What’s roiling the rupee

Current account, forex buffers are in better shape than in 2013, but the wild card may be foreign flows

May 20, 2018 09:33 pm | Updated May 21, 2018 03:57 pm IST - Chennai

If you have dollar payments to make, you should beware of the Ides of May. The behaviour of the exchange rate in May 2018 has been eerily similar to that in May 2013, the month that marked the onset of the ‘ taper tantrum’.

Sliding by more than 6% against the U.S. dollar since the beginning of 2018, the rupee now figures among the worst-performing Asian currencies. The slide has been accompanied by the cocktail of factors that always roil the exchange rate.

In 2013, hints from the U.S. Federal Reserve that it was planning to taper its bond-buying programme saw the rupee slide by more than 20% against the dollar in a mere three months from May to August. This led India to the brink of a crisis and forced RBI to take drastic intervention measures such as raising interest rates and curbing gold imports.

Should we now brace for a repeat of the episode? Comparing key exchange rate drivers between then and now shows risks to the rupee are rising, but the situation is not as dire as in 2013.

CAD under control

The main reason why the rupee is always on a sticky wicket is that India runs a persistent Current Account Deficit (CAD). That is, the country’s dollar outflows towards import of goods and services (and other short-term payments), usually exceed its dollar earnings from exports.

The wider this gap between the greenbacks flowing in and those flowing out, the more is the scramble for dollars in India, leading to a weaker rupee. This is why the absolute and relative levels of CAD are critical to judge whether the rupee is in hot waters. On both counts, India is better off today than it was in May 2013.

When taper fears hit global markets in 2013, India was in the midst of an unbridled import binge. In FY13, India splurged roughly $41 billion a month importing oil, gold, capital goods and miscellaneous items. It earned only $25 billion a month from goods exports. After adjusting for services trade, it ran up a CAD of $87.8 billion for the full year. That translated into 4.8% of GDP, well above the comfort zone of 2.5%.

Today, India’s imports are far lower, while its exports are much the same. In FY18, the import bill averaged $38 billion a month while exports brought in about $25 billion. At the end of the first nine months of FY18, therefore, India’s CAD stood at $36 billion, which is estimated to go up to $48-49 billion for the full year. Forecasters expect India to close FY18 with a CAD just short of 2% of GDP, well below the alarming levels of FY13.

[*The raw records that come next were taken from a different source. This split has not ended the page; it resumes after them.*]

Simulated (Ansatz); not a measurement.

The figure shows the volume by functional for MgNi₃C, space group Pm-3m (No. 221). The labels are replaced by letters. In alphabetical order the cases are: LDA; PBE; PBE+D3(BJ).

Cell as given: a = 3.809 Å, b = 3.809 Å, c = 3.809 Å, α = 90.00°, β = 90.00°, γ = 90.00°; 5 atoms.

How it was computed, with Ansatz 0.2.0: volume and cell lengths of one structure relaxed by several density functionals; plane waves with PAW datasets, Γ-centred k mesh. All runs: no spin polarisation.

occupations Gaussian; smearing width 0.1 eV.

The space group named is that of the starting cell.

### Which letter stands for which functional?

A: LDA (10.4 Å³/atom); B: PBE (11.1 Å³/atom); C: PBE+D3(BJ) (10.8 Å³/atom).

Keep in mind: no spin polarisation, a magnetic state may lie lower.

Given India’s perpetual dollar shortage, RBI stockpiles forex as a buffer against payment exigencies. It also draws from this war-chest to sell dollars, if the exchange rate turns unduly volatile.

A rule of thumb measure used to gauge the adequacy of these forex reserves, is the number of months worth of imports they finance. RBI held foreign currency assets of $396 billion (excluding gold) last week, which covered India’s monthly import bill about 10 times. In May 2013, RBI’s foreign currency assets had covered its monthly import bill by a precarious 6.5 times. India’s record forex kitty also gives RBI enough ammunition to intervene if there is a speculative run on the rupee.

Simmering oil

Oil imports, accounting for 25-30% of India’s import bill, is a key determinant of the size of the CAD. In 2013, global oil prices (WTI crude) were already on the boil ruling at $90-100 a barrel for two years before the taper tantrum hit. Between May and August 2013, they further shot up to $110 a barrel, worsening the deficit.

In 2018, oil prices, after staying at $30-$60 a barrel from 2015 to 2017, have just begun to simmer. Fired up by a host of factors — the OPEC’s production cutbacks, tensions in West Asia, the crisis in Venezuela and renewed U.S. sanctions on Iran — crude prices have increased from $60 in January to over $71 in May.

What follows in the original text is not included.